Thanks for reading us

End of project follow-up

We found something interesting, it seems that the PWM E channel (HRTIM1-CHE) has a 180° desync at his creation.
For exemple here :

c61aa959-0a79-4b43-b518-d608cc25f8dc1024×600 84.4 KB

The Pink PWM is generated with a phase shift of 240°, yet we can measure a shift of only 60°.

spin.pwm.setPhaseShift(PWMC, 240);

When accounting for a 180 differencial, it now behaves properly. We also tested every other PWM channel (A,C, D, F) and none other presents that issue. It could be worth investigating further, as potential issues could raise with anything exploiting this channel.

About our project itself, we realised our objectives. Our python script automatises measures and controls the instrument and has been validated.

We implemented manually a Vamp and phase shift tests, as specific measures have to be implemented based on the documentation containing each instructions, however we built a base structure with generic functions to execute the tests, so a tester would just have to refer himself to the doc to find the specific instructions, add them to a test function, but all the helpers and the feedback is implemented already.

image_2026-02-27_1333254341247×982 65.9 KB

About our PlateformIO project, we implemented simple functions to automatise the creation of test sequences, by creating a function to command our muxs (control which channel to output), and a function to create a PWM signal with custom phase shift or duty cycle.

So an automatic sequence to be tested could be to enable the desired mux channel, call the PWM function (or any that creates a specific behavior to test, it’s just that we only implemented PWM generation as that was the task we were asked to do), and the program would end there, instrument measures to validate the test being handled by the python script.

We created this testbench to ensure our design was usable and that we weren’t getting noise/attenuation by using muxs, but none was happening.

image_2026-02-27_1259043241920×887 229 KB

We tested the frequency we could use, and the signals remainted stable until > 1000kHz.

We imagined a standard test bench (and test sequence) :

1. A design with two slots to put two spins, one to control muxes (via the functions we created) and another to test a specific functionnality from the SPIN (we implemented PWM but it can be any functionnality).
2. Then link each channels to a specific mux channel, like all DAC to the channel 0, three PWMs to channel 1, the other three to channel 2 etc..
3. Then you can use the python script to activate the mux channels you want via the first spin, load the sequence to be tested in the 2nd spin, and execute the test sequence on python. When it’s over, you can immediately check if anything was KO or not.
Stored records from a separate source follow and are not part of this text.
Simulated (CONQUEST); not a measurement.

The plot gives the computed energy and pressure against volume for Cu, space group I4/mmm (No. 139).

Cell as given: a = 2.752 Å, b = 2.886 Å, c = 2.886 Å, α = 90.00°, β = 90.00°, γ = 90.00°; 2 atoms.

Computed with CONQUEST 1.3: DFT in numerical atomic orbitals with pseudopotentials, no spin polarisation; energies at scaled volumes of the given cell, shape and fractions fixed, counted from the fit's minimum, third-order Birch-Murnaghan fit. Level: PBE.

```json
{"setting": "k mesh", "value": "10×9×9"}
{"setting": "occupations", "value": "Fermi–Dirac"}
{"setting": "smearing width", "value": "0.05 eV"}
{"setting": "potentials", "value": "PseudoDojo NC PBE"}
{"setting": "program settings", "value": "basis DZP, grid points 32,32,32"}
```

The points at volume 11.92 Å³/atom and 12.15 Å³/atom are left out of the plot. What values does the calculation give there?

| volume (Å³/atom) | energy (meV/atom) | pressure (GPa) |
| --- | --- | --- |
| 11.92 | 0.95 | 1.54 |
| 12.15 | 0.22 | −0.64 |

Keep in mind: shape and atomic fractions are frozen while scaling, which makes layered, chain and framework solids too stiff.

Long term, you could just make a static test for every functionnality and once it’s done, you can easely test any merge request by cloning it, build it with the test sequence, and run the py script, effectively fully automatising it.

The full py script and c program are detailed in our Readme that we pushed to the project repo on git and in the Moodle repo (from mr villa).

Great work @C-Prevot !
We’ll iterate on that to get more testing coverage.
It’s nice to see that the analog multiplexing actually does work without polluting the measurements.